April 11, 2012
This article was contributed by Nathan Willis
The Debian project recently debated the inherent trade-offs between making a bug reporting tool easy to use and turning it into a firehose that puts out more volume than the developers and maintainers can process. The impetus this time was false-positives caught by the Debian bug tracking system's (BTS) spam filter, but it is a question that the distribution — and indeed most distributions — grapple with regularly.
Why we foo
Michael Welle raised the issue on the Debian-devel mailing list, reporting
that he had attempted to file a bug and was surprised when the BTS rejected
his report because it contained a blacklisted URL. The surprise was that
describing the bug in question required him to use a URL, and he had chosen
what he thought was a general-purpose example: www.foo.org. But
evidently the foo.org domain is on the blacklist of the uribl.com filtering service, which the BTS uses to strain out incoming spam. "Interesting user experience, bug reporters will like that big time..." Welle said.
Martin Krafft and Andrey Rahmatullin quickly replied that only RFC 2606-defined example URLs should be used in bug reports, to which Welle asked whether it was unreasonable to expect users to read an RFC before reporting a bug. Rahmatullin responded that users should "try not to use suspicious URLs."

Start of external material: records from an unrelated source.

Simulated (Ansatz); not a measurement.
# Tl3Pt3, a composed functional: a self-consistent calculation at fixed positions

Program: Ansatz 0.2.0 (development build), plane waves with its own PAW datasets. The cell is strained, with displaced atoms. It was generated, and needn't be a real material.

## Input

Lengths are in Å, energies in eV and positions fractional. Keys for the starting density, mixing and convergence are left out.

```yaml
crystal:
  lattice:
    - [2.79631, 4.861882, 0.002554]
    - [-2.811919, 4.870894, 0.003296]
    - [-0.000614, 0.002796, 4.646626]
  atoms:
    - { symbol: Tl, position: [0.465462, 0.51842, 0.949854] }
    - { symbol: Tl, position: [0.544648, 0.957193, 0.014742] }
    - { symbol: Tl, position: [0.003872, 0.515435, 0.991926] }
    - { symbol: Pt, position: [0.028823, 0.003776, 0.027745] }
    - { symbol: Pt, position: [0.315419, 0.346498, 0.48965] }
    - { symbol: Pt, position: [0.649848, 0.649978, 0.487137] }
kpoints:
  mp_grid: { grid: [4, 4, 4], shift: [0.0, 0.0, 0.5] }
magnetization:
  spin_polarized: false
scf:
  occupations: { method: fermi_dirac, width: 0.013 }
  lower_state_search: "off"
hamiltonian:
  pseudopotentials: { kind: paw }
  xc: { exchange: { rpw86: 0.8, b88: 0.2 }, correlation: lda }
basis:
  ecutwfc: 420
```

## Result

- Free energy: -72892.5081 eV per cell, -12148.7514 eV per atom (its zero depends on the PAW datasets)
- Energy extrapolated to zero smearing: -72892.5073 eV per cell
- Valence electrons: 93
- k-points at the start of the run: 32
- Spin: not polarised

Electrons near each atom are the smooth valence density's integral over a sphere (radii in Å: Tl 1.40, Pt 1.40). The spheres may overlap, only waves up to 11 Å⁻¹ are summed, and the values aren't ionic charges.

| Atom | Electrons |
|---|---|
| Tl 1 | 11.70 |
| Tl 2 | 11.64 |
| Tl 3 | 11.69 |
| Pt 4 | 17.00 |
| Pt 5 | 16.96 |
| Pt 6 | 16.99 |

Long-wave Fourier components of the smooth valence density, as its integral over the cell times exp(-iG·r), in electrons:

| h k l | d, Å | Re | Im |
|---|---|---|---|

At that point, Russ Allbery said
that the root of the problem "is that foo.org is a real domain, and
one that appears to be owned by one of those domain parking companies that
quite likely could be doing lots of grey things with the domain. A lot of
those companies are at the least spammers." In all likelihood, he
added, foo.org really was used for spam at some point, although he
conceded that it could be a false positive, due to others, like Welle,
choosing it for its placeholder meaning (ironically, "foo" is documented
as a placeholder in RFC 3092).
Getting practical
To that, Welle replied that he found the reliance on a real-time blacklist managed by a third party problematic. Fernando Lemos asked whether there was really any way to fix it. "We certainly can't disable spam filters or we'll be flooded with spam." Also, he added, because the BTS returns an error message explaining what blocked the bug from being accepted, in all likelihood real users will be able to correct the problem and resubmit. Anyone who cannot decipher the message and fix it is probably "not very tech-savvy," which decreases the odds that the report would be particularly useful. "I'm not saying it's good that we miss reports like this," he concluded, "but we must put things into perspective."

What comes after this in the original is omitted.